So, the super-entity may not result from conspiracy. . . Braha suspects they will compete in the market but act together on common interests. Resisting changes to the network structure may be one such common interest.
It doesn't matter whether or not this network is conscious and intentional (i.e., conspiratorial in nature) to the people who are deprived wealth through its hoarding; their suffering is the same either way. That its collective actions would be aimed toward self-preservation (i.e., maintaining an impervious system of wealth concentration against all threats) is quite unsurprising. An effective system's first priority is always the propagation of itself. Events (like the Lehman collapse) or threats (like greater regulation or taxation) are bound to elicit strong concerted efforts.

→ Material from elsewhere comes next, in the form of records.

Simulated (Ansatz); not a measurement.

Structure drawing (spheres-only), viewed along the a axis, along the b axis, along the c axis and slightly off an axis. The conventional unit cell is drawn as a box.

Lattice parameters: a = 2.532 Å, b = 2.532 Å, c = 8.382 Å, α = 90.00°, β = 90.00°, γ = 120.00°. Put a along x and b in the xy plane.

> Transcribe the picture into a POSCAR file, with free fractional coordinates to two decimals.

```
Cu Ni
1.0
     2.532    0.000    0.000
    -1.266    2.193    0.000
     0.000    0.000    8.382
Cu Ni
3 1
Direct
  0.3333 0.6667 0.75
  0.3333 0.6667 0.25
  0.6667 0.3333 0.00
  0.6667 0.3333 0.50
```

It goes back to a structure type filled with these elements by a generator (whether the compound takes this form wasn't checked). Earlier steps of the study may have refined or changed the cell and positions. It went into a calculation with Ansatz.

That being said, i think it's useful not to demonize rich individuals or ascribe undue responsibility for current circumstances to those at the top. In the same way that many of these people did not earn their wealth (or may not 'deserve' the sums they have been paid), neither are they the authors of the system in which they thrive. Similarly, those suffering at the bottom are not accountable for their 'lot in life'; everyone is born into a story s/he did not create and cannot fully control. We would do well not always to conflate success with individual agency, even though such a suggestion flies in the face of the American story. Rather, do as these academics have done and examine the system, and consider how best to reform the system without egregiously punishing those not truly responsible for its harms.